Judging a Book by its Cover: Physical Image in Frankenstein and Beauty and the Beast

At the risk of only comparing our readings to Disney, I found some similarities between Frankenstein by Mary Shelley and Beauty and the Beast.  Though the stories of the monster and the Beast’s creations differ greatly, their lives are markedly similar. Both are cast off from society and forced to live in isolation. Humans are afraid of them because of their unnatural appearance.

Shelley’s monster first discovers that he is different one day when he sees himself in a clear pool. His difference from Felix, Agatha, and the old man troubles him because he wants to be just like the family that he has grown to care so much about. He quickly makes the connection, however, that his looks are why the man in the first hut and the people in the village ran away.

Knowing that his appearance will cause his isolation, the monster hides himself from all people for the year, all the while watching Felix and the family. He learns to speak alongside Safie and is quite well-spoken (though admittedly, his words are told through Robert Walton’s explanation of Victor Frankenstein’s story, who is recounting what the monster said). Still, the monster’s interest in Paradise Lost and his analysis of it indicate a certain level of education and intelligence.

Thus, Frankenstein’s monster is an intelligent creature whose only act of violence (that we know of thus far) was in frustration and anger at the way he was treated. The Beast in the 1991 animated Disney film was less tamed, and his behaviors were similar to that of an untamed animal. He lashes out at Maurice and knows little of human nature.

Alternately, in the original Grimm’s fairy tale (which can be read here), the Beast is similarly eloquent. In fact, when the Beast asked Beauty if she thought he was ugly, she responds in the affirmative but then adds “but I believe you are very good natured.” The Beast, in spite of his short fuse (for he does lash out at Belle’s father when he tries to take a rose from his garden), seems to have a good education.

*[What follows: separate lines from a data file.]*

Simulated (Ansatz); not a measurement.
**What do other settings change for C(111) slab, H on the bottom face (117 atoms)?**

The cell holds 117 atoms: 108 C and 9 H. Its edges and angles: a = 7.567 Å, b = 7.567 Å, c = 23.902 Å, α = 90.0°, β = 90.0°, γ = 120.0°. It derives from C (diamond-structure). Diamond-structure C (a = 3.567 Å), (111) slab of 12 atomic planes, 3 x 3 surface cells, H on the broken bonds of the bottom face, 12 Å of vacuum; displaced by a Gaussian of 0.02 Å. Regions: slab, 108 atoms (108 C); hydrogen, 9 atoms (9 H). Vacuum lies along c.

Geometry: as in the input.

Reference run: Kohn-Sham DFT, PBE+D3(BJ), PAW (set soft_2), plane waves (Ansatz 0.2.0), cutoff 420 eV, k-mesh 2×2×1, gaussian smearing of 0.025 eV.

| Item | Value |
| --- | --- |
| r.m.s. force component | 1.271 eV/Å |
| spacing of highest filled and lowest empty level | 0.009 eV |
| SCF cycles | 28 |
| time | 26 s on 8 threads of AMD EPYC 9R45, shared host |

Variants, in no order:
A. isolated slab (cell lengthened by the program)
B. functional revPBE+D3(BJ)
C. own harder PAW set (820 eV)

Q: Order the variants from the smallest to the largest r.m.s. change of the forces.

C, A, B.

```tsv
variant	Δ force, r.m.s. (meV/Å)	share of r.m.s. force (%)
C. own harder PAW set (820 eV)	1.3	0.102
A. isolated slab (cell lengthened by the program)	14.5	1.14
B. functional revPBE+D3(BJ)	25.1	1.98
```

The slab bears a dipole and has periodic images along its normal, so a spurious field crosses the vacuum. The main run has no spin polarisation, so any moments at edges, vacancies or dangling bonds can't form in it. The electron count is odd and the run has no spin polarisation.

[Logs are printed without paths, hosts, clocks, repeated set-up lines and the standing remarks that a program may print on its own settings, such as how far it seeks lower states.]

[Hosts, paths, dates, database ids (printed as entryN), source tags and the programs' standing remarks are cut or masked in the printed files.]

Of course, that education is due to his status as a prince, and his temper, like Frankenstein’s monster, is likely due to the discrimination against him. Still, it makes me wonder: both pieces were published in the early 1800’s. In both works, it’s clear that there was at least some understanding that appearance was a poor judge of character and that unjust persecution can alter a man’s character for the worse. Why, then, does our society still value beauty and image so much? It’s been over 200 years since the message was published in these two rather popular works of fiction. Why do we scorn those who are different?

(I apologize for my second Disney reference. I promise to try and mature my tastes before the fourth journal entry.)